16. “Die a Happy Man,” Thomas Rhett

"If I had written that song and no one had any idea who my wife was, or I wasn’t married, or I was whatever, I think it would have had a whole different effect. But I think that people knew who my wife was and how much that we shared each other on Instagram, and our love story." (Read the interview.)

15. “Humble and Kind,” Tim McGraw

"It's just such a special song and it reminded me of the things that you heard growing up. The things that you would always strive for as a father, and as a person, and as a friend. And all those things you try to be. You miss the mark most of the time but you’d strive to be that." (See the interview.)

14. “What Ifs,” Kane Brown feat. Lauren Alaina

"Back then I didn’t know where my career was gonna go after that song. It is a big song for anybody, for their first No. 1. To have to come back with another song and hope that it reaches that point, it was kind of scary. But now looking back, it’s like that started my career. … 'What Ifs' was the one that pushed me over the top and gave me a name in country music." (Read the interview.)

13. “Red Solo Cup,” Toby Keith

"We’ve been doing it live for eight years now, but there was a point where it was so hot that it was like the second they saw any inkling on stage that it was coming, you’d hear the crowd start taking off. And it was Super Bowl loud, you know what I mean? Everybody in the world wanted to hear the 'Solo Cup.'" (Read the interview.)

12. “My Church,” Maren Morris

"I was out in Los Angeles, driving around trying to find the ocean. I was on the PCH and I was just listening to music. It was so nice out and I just love being in the car and listening to music. It’s how I de-stress and I thought to myself, 'This is like church to me. This is where I feel really spiritual and just free.' So I wrote in my phone, immediately, 'My Church' would be such a great song title." (Read the interview.)

11. “Tequila,” Dan + Shay

"We also heard some arguments that no one drinks tequila, which we drink tequila. All of our friends do, so I don’t know if that was valid. We shot that one out the door really quickly. But yeah, apparently a lot of people like drinking tequila and a lot of people ended up liking listening to the song, too." -- Dan Smyers (Read the interview.)

10. “Meant to Be,” Bebe Rexha (feat. Florida Georgia Line)

"We wrote the song out in LA, so that was very untraditional for what we do. But it’s another testament to getting out of our comfort zone a little bit, getting out of the box, doing stuff that’s not really done here in Nashville, and I think that was a very rewarding experience from day one." -- Tyler Hubbard (Read the interview.)

9. “That’s My Kind of Night,” Luke Bryan

"'That’s My Kind of Night' is just another energetic, high-energy stadium song. It’s so hard to find those up-tempos that really move the needle for you. ... And 'That’s My Kind of Night' just works for a good time and you gotta have those, in my opinion, in your career. And it did, it gave me another element of a big ol’ fun up-tempo." (Read the interview.)

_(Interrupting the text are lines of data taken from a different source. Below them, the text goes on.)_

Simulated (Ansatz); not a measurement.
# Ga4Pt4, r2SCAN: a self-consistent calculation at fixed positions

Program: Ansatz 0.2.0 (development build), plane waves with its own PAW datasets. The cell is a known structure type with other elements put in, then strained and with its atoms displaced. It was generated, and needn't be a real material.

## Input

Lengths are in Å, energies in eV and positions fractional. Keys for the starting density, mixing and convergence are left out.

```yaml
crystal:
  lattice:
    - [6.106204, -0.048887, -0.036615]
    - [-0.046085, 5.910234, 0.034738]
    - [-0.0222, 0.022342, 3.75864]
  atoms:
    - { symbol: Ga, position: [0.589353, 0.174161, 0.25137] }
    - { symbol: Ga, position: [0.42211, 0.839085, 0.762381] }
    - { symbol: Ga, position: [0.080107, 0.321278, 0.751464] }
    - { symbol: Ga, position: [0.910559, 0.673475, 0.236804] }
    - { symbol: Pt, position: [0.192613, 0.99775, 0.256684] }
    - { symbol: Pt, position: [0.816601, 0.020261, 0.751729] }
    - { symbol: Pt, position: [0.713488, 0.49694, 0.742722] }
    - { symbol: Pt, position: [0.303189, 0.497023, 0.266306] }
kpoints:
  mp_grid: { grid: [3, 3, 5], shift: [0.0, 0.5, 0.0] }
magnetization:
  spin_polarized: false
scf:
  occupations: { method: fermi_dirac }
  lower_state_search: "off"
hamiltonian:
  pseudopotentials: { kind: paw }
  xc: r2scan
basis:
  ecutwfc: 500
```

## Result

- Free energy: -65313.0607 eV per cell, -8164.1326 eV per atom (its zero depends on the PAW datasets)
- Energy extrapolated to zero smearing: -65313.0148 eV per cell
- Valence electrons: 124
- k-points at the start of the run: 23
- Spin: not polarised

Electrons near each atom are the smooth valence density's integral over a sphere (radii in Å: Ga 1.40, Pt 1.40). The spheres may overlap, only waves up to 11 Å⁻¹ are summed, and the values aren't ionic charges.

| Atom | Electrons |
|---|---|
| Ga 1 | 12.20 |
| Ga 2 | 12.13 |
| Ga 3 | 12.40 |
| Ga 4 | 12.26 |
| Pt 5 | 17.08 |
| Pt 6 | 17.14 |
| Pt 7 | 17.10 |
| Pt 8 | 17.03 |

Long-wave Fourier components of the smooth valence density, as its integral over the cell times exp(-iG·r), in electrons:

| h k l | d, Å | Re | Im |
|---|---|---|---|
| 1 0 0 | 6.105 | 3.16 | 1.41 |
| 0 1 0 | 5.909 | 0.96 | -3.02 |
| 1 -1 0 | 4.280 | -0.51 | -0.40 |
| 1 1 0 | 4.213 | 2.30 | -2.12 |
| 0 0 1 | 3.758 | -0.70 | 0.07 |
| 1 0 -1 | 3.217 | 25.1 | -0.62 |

8. “Springsteen,” Eric Church

"I had music change me as a younger man. When I heard a certain song, it was the reason that I picked up a guitar. The most interesting thing about music is, no matter how old I get, when I hear that song, I'm 16 years old again. I think that's what so great about music. It captures a moment in time. It never ages. It never gets old." (See the interview.)

7. “Girl Crush,” Little Big Town

"There was a little bit of controversy when it first started. Not everybody in the morning time, like on their drive to school, wants to hear provocative lyrics, and the girls wrote it in a provocative way on purpose, so it says, 'Taste your lips.' It’s about jealousy. It was like a modern version of 'Jolene' in a way." -- Karen Fairchild (Read the interview.)

6. “Wagon Wheel,” Darius Rucker

"I don’t go to a lot of bars or anything, but we were somewhere in Missouri and decided to go out on a night off. We went into this bar where bands were playing. I walked over and they had a sign on the stage and it said, '22 days since someone played "Wagon Wheel."' [Laughs] I thought that was so awesome. That is so awesome to have a song that’s impacting people so much that they want to hate it." (Read the interview.)

5. “Blown Away,” Carrie Underwood

"One of the reasons I was drawn to the song is that I love strong female characters who take a stand in some way. I love that the girl in the song was pushed to her breaking point and she’s like, 'I hope everything is gone.' Blow this house down, like leaving it up to nature but she still takes ownership over herself and her feelings and just stands up for herself." (Read the interview.)

4. “Dirt Road Anthem,” Jason Aldean

"It was such a different-sounding song on the radio than anything else that was out there. A lot of people loved it, a lot of people hated it, and to me that’s what music’s about, anyway. I’ve always said I want ‘em to love it or hate it. Either way. I’d rather them feel passionate about it one way or the other." (Read the interview.)

3. “Cruise,” Florida Georgia Line

"It was really cool to be a part of that process for both of us, to create it, to record it, to take it out on the road, to watch it grow, watch it build and meet fans along the way, see their excitement. That’s the song that put us on the map in a huge way, in a really quick way, in a very humbling way." -- Brian Kelley (Read the interview.)

2. “Need You Now,” Lady Antebellum

"We’ve definitely heard the booty call thing a lot. But I think it’s more than that. What I like about this song, when I look back and think about it, and maybe what we related to so much, is there’s still a little tinge of hope. … I’m not quite over this and I’m not giving up yet. We’re still calling each other late at night." -- Charles Kelley (Read the interview.)

1. “The House That Built Me,” Miranda Lambert

"What I appreciate the most about it is that they took a long time to write it. I love that they went back and forth and back and forth, trying to get it perfect for a long time. It’s one of those songs that every single person thinks it’s about them and their life. I mean, how can it be that universal? It’s an emotion they captured so well. I felt like when I first heard it, that I was hearing my story and that’s how everybody feels." (Read the interview.)